Growing Pains – Bootstrapping a new Language
Creating a programming language is hard. I’m not talking about the kind of hard that’s involved in math problems or even getting pwned with that rather expensive new internet connection (no, its not the mouse either… you’re really just not that good;). No, I’m talking about the sheer amount of effort required to first come up with your amazing, world changing programming language, and then realizing that you actually need to implement the whole thing a few times over, using variations of that language that are in-fact worse than what you started with (unless your using Java, in which case, jump right ahead).
As you might have guessed I’m mainly writing this out of mere frustration, that even the dumbed down, simplified variation of Mention that I’m attempting to bootstrap is going, well, slowly. Very slowly.
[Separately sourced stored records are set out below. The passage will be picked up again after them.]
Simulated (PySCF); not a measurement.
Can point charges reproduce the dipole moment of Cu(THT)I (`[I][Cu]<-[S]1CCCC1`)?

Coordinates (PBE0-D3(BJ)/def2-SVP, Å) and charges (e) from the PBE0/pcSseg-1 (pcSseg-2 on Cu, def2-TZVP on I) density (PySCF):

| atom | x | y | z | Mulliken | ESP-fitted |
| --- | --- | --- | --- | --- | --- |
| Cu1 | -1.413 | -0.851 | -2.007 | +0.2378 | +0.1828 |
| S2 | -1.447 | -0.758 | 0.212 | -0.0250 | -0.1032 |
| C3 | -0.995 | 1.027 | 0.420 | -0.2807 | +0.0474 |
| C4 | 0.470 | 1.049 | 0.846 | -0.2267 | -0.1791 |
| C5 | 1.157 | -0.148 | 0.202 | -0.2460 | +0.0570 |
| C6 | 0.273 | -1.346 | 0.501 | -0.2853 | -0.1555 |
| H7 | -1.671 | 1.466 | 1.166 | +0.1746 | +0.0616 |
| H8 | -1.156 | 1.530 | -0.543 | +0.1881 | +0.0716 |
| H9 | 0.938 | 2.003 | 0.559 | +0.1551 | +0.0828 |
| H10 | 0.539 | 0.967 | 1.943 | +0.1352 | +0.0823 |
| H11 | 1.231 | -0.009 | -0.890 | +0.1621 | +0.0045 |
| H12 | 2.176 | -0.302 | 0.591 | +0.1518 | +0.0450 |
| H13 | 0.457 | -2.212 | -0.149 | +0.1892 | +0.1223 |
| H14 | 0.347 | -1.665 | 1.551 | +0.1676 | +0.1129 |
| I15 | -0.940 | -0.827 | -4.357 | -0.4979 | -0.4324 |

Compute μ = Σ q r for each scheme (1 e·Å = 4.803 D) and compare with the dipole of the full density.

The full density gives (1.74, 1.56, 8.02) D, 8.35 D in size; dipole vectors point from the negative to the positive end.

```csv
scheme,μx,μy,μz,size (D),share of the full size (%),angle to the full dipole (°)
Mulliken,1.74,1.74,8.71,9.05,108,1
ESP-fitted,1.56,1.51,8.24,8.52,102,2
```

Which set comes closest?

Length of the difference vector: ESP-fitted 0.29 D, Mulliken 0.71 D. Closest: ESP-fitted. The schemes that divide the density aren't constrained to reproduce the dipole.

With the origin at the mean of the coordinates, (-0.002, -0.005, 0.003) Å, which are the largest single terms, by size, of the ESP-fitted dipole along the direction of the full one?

So far I’ve come to the conclusion that there may even be some general rules of thumb, which to the enlightened few, might not actually seem all that obvious. Firstly, the current attempt to bootstrap Mention is utilizing the Squeak programming language/tool-chain, in the hopes that it would help to speed up the development process. It didn’t. Actually, I’m even wondering if its actually slowing me down… Which brings me to the obvious question. Why?
The most useful languages that spring to mind after asking this question, probably actually come from the Lisp family, along the lines of some dialect of Scheme + a parsing language to complete the picture. But what would make a language like Lisp, outgun its successors like Smalltalk or perhaps even python. Well, actually, I think python might even work, but Smalltalk has issues… Namespace issues.
The issues with Smalltalk I’m referring to are the conventions surrounding the naming of global variables, or at least the lack-there-of. Many scripting languages and most Lisps, allow the programmer to assign to any old variable name, and its simply there, for the entire world to see. But of course, when you have to think in objects, you can’t expect to have globals. After all, good Object-Oriented software should be based on the interaction of object, and not glorified globals, singletons, or otherwise. Although you could be mistaken for thinking that the Application object is actually a global, but of course its not. Why, well I’m not sure really, its just not.
I’d rather not go on any further with this, but the point is simple. We know that software systems evolve, and don’t simply get designed and then implemented. And we know that software is not actually re-used until at least some refactoring has been performed (generally more than some). So why can’t we just use our globals while we understand the problem we’re working on, and if they do the job we can just keep them, and if they really are flakey code smells bend on silicon armageddon then we can simply refactor them once we understand how the problem breaks down into the individual problem level (application, subsystem, et cetera) objects.